Four months later, my brain is still processing the information. So slowly.
When I heard about Dave, I thought of Rara. I thought of how she would now have to walk through the same ground that I had just covered. She had to mark three days, three weeks, three months. Her brain would remind her ‘he’s gone’ over and over, and a hole would open in her center that would try to suck her through it. She would break down crying mid-sentence, because of a smell, a song, a memory that surfaced without permission.
I hate that anyone should have to go through that. If I could take on all the grief of all the people in the world just so no one else would ever have to go through this, I would. Carrying everyone else’s grief can’t possibly be much worse than carrying just my own.
So, I wrote her a letter and said that, when she got out, we would meet in person, and we would talk and cry. It was all I could do for her.
I didn’t think that through. It meant that I’d someday have to actually meet her in person, thereby, shattering the safe, insular world that I’ve painstakingly built between me as a person and me as a blogger. I envy those of you to whom it is the same thing.
Meeting in person means your barriers are all gone. People can see your body language and hear your tone of voice. You can’t edit what you say after you say it. You can’t hide the introvert/PTSD terror on your face when a waitress leans in way too close to do a triple take at your glowing, red, demon eyes. Nothing makes a bit of sense these days, so perhaps your lot in life now is demon. Okay then.
Then you realize that your eyes are actually glowing red, because they’re reflecting a nearby red umbrella and you’re not a demon after all. Some small part of you is disappointed, because being a demon would at least give you a sense of purpose.
Since Male died, the people I’ve wanted to talk to the most are the people who are going through this themselves, because they understand. I have a feeling that Rara would understand regardless, but the fact that she is going through it made me feel like it might be okay.
We didn’t talk about death and grief and terrible things all the time, but when we did, we talked about it with the ease that only people mired in the same damn muck can have.
A few months before Male died, he asked me to come up with three songs that always remind me of him.
Music was as important to Male as it is to me and he was a huge fan of the mix tape. He made one for me when we started dating and many others over the course of the fifteen years we knew each other.
He liked themes. His latest project was to collect songs from his closest people to form a musical landscape of himself. As far as I know, he never finished it, but since I’m still waiting for his computer four months later, I’m not sure.

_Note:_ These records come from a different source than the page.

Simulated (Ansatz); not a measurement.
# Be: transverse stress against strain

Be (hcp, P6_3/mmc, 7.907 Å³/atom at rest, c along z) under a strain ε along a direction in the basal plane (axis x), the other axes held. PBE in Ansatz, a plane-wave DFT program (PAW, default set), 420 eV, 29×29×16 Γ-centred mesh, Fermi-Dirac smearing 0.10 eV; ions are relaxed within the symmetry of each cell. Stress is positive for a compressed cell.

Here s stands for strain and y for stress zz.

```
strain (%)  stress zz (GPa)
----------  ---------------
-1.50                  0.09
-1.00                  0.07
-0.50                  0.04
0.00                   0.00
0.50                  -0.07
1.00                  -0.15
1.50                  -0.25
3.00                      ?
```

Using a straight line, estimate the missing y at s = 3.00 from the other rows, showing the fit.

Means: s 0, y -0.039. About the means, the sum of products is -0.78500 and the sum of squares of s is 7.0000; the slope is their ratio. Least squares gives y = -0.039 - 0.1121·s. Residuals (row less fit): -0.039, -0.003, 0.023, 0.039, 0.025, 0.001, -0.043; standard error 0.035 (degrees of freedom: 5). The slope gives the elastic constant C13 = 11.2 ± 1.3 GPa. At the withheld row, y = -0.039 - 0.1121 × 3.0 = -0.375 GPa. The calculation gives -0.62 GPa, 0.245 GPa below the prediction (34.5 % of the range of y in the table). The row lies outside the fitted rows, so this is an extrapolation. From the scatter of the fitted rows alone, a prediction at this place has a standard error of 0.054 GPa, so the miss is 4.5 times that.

I never gave him my selections. It’s not that I forgot. I didn’t. I decided to take the project seriously. I have a massive music collection consisting of music from nearly all cultures and time periods of human history. I’m not overstating; I have some renditions of traditional songs that date back thousands of years, and music from cultures I know nothing about or that don’t even exist anymore. 45,733 songs, 121.5 days, 211.89 GB according to iTunes. That’s a lot of music to wade through for just three songs. I started making a list.
Immediately after Male died, I couldn’t listen to about 90% of my music. Every song in some way reminded me of Male, even if it had no direct correlation. I had to create a playlist of innocuous songs and even then, the occasional memory came flooding back.
When he died, I gave up on the project of finding three Male songs, but I still owe him that. Originally, he gave me the caveat that I wasn’t allowed to use any songs that he already used on a mixed tape, but since he’s gone now, I’m breaking that rule.
Today, I’m doing Male’s list. These are songs that will always and forever remind me of him.
I could pick any Toots & The Maytals song and it would fit. I wrote about another one before when I did the 25 day song challenge.
Male was the one who fostered my love of all things Ska and Rocksteady. While I was a teenager, listening to the most hardcore of hardcores, Male was a rude boy with his red 9-hole Doc Martens, braces, flight jacket, and pork pie hat, which I have:
I was too punk for words and thought anything that wasn’t hardcore was for sissies. It wasn’t until I grew up a little that I realized how dumb I was. Now, I love all kinds of music. Toots is my favorite in this genre and I owe it to Male. Pressure Drop was his favorite Toots song.
It is you
It is you, you
It is you
I say a pressure drop, oh pressure Oh yeah, pressure drop a drop on you I say a pressure drop, oh pressure Oh yeah, pressure drop a drop on you
I say when it drops, oh you gonna feel it Know that you were doing wrong I say when it drops, oh you gonna feel it Know that you were doing wrong
Male put this song on his Mountain Mix. That was a mix he made for when he realized that we should be together, right after this night happened. From that point on, we were together-together instead of half-assing it like we had been for ten years, though we still never really defined our “relationship.”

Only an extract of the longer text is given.